GREENVILLE — A lot can happen in 20 years. And this year, euphoria is proving the point with a lineup of events that is at once new and unique but also familiar.
This year’s food wine and music festival will bring 81 events during four days in September. These include 18 classroom culinary learning experiences, seven Michelin chefs and two events that honor Greenville’s culinary past.
“We really felt like we wanted to highlight what makes Greenville and the culinary scene so great,” said Morgan Allen, executive director of euphoria. “We had lots of people giving us ideas and places we might not think about.”
This year is an examination and a celebration of Greenville’s culinary landscape over the last 20 years.

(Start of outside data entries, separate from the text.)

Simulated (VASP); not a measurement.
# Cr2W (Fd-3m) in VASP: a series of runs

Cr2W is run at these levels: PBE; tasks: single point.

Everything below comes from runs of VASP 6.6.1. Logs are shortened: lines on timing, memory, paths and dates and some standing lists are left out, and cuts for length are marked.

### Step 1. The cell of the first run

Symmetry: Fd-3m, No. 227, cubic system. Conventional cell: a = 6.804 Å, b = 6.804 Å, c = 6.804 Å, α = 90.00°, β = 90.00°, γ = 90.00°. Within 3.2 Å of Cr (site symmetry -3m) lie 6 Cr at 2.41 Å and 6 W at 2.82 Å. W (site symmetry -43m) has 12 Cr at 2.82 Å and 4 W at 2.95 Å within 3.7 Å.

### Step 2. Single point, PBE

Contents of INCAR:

The festival that started as Southern Exposure with a wine tasting and Ritz crackers on Saturday and a jazz brunch on Sunday has evolved into a four-day festival in the fall, but a year-round event. The Spring Fest takes place Thursday, April 23 – Sunday, April 27.
Each year has brought something new, from a concerted partnership with Michelin in 2016 to a more-focused effort to diversify the culinary talent in 2022, to an effort to uplift smaller restaurants this year.
This year brings new locations and restaurant participants including Maria’s Kitchen at The Drop-In Store, a beloved bodega that sits in the back of a convenience store on the edge of the North Main community.
Another will be held at Spinx Market & Eatery, which opened in the fall in the West End and serves up a wine selection, locally made sourdough and the gas station’s famous fried chicken.
And yet another first, one of the guest-chef dinners Saturday evening will be held at Saskatoon Steakhouse & Wild Game. The restaurant owned by Edmund and Renee Woo has been serving a unique wild game steakhouse experience for over 30 years.
“We wanted to be really intentional about let’s find something that hits so many places in Greenville and the diversity in cuisine,” Allen said.
At 20 years now, euphoria is leaning into its grassroots, but in a more formal way. The four-person staff has organized a variety of experiences based on local connections.
No superstar Emeril this year, but there are some exciting attendees.
Jordan Kahn, owner of the two-Michelin star and Michelin green star restaurant Verspertine and the one-star restaurant Meteora in Los Angeles will cook at a dinner with three other Michelin chefs Saturday evening. The chef who was born in Savannah, Ga., at 17, was the youngest chef to work at The French Laundry, Thomas Keller’s famed restaurant.
Looking to the past, euphoria will be a dinner honoring Devereaux’s, the former ambitious restaurant that decades ago pushed the bounds of eating in the Upstate during its nine-year run.
Another event will pay homage to American Grocery Restaurant, which operated in the space that is now Curean for 10 years. The restaurant, which opened in 2007, is considered one of the first in Greenville to push forward and honor local sourcing.
This year also brings the most classroom sessions, which meld learning and flavor, and a free community concert which will take place Wednesday, Sept. 17 at Camperdown Plaza.
The euphoria non-profit arm, Local Boys Do Good donated $140,000, the most ever, from funds raise during last year’s events.
The money, which was presented Wednesday evening went to seven local non-profits, with each receiving $20,000: Walt’s Waltz, the Meyer Center for Special Children, Mill Village Farms, Feed & Seed, Southern Smoke Foundation, The Family Effect and a la Heart GVL, a new initiative to provide emergency assistance and support to local food and beverage industry workers.
Tickets for euphoria go on sale April 24. The schedule is available online now.